Pietro Paltronieri (attributed)
“Il Mirandolese dalle Prospettive”
mirandola 1673 – 1741 bologna
three capricci with figures among classical ruins
one – 147.3 x 155.6 cm.; another – 146.1 x 158.8 cm.; another – 143.5 x 158.8 cm.; oil on canvas
- Giancarlo Sestieri, Il Capriccio Architettonico: in Italia nel XVII e XVIII secolo, (2015), Rome, illus. Vol II, figs. 20a, b & c, pp. 408-9.
Called Il Mirandolese dalle prospettive (the Mirandolese of the perspectives), Pietro Paltronieri “was the Viviano (Codazzi) of the later age (the first part of the 18th century),” writes Luigi Lanzi in his 1828 The History of Painting in Italy. The painter was sufficiently famous in his own time to be included with luminary artists Canaletto, Marco and Sebastiano Ricci, and Cimaroli, in a remarkable 1726 project involving each artist painting an imaginary, allegorical tomb for England’s Duke of Richmond, celebrating a recent triumph of the Whig Party.
Born in Mirandola, 50 kilometers north of Bologna, the 17th century birthplace of Italian quadratura (architecturally illusionistic) painting, Paltronieri’s perspectivally-based work is rooted in this tradition. Unlike other painters, whose views focus solely on classicism, Paltronieri’s subject matter is wider ranging, often including Gothic churches, construction sites, vernacular houses and apartments, fountains and wells – the scenography of the everyday.
Paltronieri often worked at a large scale on elaborately shaped canvases and with multiple pictures forming a single suite of pictures. The effects can be highly decorative.

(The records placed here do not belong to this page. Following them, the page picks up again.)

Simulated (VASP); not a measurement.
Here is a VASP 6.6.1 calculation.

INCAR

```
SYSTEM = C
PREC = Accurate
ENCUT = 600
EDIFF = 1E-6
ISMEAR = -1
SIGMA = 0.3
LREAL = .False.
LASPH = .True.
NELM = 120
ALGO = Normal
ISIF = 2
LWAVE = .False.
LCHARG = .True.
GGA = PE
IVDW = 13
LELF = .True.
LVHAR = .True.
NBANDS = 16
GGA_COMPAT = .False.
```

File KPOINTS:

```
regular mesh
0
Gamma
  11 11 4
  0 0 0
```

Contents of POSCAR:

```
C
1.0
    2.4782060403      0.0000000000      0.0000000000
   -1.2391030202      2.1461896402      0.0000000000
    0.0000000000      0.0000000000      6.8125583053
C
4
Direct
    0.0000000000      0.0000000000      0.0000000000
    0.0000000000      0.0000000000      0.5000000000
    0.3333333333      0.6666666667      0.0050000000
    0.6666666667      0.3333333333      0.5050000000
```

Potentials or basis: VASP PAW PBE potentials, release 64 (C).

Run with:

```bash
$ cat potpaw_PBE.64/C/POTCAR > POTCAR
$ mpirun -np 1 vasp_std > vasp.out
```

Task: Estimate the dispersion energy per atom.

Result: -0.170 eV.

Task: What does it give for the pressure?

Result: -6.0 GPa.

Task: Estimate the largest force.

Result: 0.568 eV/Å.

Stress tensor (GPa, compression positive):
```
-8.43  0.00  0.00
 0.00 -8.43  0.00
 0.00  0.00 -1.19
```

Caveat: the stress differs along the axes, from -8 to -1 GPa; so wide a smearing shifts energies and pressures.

The large size and scale of these three capricci, their decorative effect as well as subject matter and treatment – classical and other ancient buildings, in dramatic perspective, silhouetted against a brilliant blue, cloud-bedecked sky, townfolks going about their everyday business – is characteristic of the artist’s oeuvre. Pictured in Giancarlo Sestiari’s 2015 Il Capriccio Architettonico: in Italia nel XVII e XVIII secolo, Rome: Vol II, figures 20a, b & c, pp. 408 & 409.
Paltronieri’s work is represented in the collections of the Royal Institute of British Architects, Gemaldegalerie Alte Meister in Dresden, and Nelson-Atkins Museum.